In Israelite culture, bodies normally remained on burial benches only long enough for decomposition to reduce them to skeletons. To make room for more recently deceased relatives, the living would periodically transfer bones from the benches to the repository areas within the tombs.
Bone repositories in tombs were areas for the gathering of bones of multiple generations of family members. They were large enough to accommodate the bones of an entire Israelite family line. In tombs with multiple rooms, the repositories might even extend through a wall and under a bench in an adjoining room.
We know that Israelites hoped to remain interconnected with even larger segments of their kin relations than the multiple generations of a single family line (Hallote 2001, pp. 61–62). The evidence of large tomb complexes owned by well-off families leaves little room for doubt. The eighth- and seventh-century B.C.E. cave complex beneath the St. Étienne Monastery in Jerusalem, for example, contains a total of five standard burial rooms arrayed around a common entrance chamber. This elaborate underground structure allowed for several lineage-branches of an entire kin-group to share common interment. (See Bloch-Smith 1992, pp. 221, 237–38; Nutkowicz 2006, pp. 90, 93, figs. 11/1 and 11/2 [between p. 96 and p. 97], fig. 22 [between p. 192 and p. 193]. For a fine overview of this complex, with color photographs, see Barkay & Kloner 1986.)

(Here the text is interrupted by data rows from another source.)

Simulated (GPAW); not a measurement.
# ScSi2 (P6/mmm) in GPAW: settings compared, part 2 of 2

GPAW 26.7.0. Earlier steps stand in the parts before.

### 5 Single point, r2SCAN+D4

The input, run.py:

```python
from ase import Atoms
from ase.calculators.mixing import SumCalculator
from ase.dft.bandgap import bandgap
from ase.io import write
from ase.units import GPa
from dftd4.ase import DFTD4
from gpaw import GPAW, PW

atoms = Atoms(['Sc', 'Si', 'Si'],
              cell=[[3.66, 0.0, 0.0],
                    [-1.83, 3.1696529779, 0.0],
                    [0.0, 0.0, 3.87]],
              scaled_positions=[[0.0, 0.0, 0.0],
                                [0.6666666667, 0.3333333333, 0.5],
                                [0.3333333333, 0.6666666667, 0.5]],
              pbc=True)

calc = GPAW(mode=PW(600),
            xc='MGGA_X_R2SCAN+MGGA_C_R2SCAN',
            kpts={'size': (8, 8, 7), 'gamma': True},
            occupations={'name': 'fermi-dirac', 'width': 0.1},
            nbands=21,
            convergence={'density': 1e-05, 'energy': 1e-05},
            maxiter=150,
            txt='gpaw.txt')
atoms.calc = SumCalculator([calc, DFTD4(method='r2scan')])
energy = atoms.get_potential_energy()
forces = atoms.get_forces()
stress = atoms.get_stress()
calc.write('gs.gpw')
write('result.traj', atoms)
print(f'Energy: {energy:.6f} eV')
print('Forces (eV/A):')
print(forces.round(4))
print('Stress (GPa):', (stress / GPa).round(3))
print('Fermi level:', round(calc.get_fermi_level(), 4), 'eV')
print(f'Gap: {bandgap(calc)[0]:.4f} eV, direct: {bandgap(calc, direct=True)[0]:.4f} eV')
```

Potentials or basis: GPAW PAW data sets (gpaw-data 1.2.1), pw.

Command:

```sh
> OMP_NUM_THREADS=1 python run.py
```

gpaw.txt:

The several family lines buried in the different rooms of the complex must have been genealogically related. A unique sarcophagi chamber lies to the far east of the other St. Étienne rooms. It stands behind them, accessible only by passing through the sixth numbered room of the structure. It has no repository, and its small number of rock hewn coffins would not have accommodated a family line. Only a few bodies would have lay there, whose remains were never to be moved. The chamber must have interred only the revered remains of ancient ancestors. The natural interpretation is that these persons were the founders and taproot of the entire kin-group buried in the complex (Barkay & Kloner 1986, pp. 34, 39).
As a fascinating parallel, ethnography reveals that some traditional African burial grounds are associated with both family lines and larger genealogical segments of society. Thus, the Ndali not only bury family members together but also strive to inter all members of a given clan in the same special plot, which they call a masheto. Within the plot, each grave points toward the clan’s place of origin (Kuchifumo) (Mbisa 1993, pp. 16, 19). As in traditional Israelite burial practice, the Ndali thus nurture a kinship system that extends out beyond the extended family to the entire kin-group.
The Gathering of Hebrew Souls to Their People
We have seen that one of death’s worse threats was its power to sever (גזר, כרת, ‘cut off’) the family ties rooted in ancestral land that bundled kinfolk together in community (Exod 31:14; Lev 20:2–3; Lam 3:54; Ps 31:22; 88:5–6; Ezek 37:11). It is rather natural, then, that the biblical texts proclaim that the opposite fate to being ‘cut off’ is to be ‘gathered’ to one’s people. Since cold, dank Sheol’s menace is isolation, its antidote is the warmth of community available in the company of one’s living-dead ancestors, to whom one hopes to be ‘gathered’ (אסף; e.g., Gen 25:8, 17; 35:29; 49:33; Num 20:24; 27:13; Deut 32:50; Judg 2:10; 2 Kgs 22:20).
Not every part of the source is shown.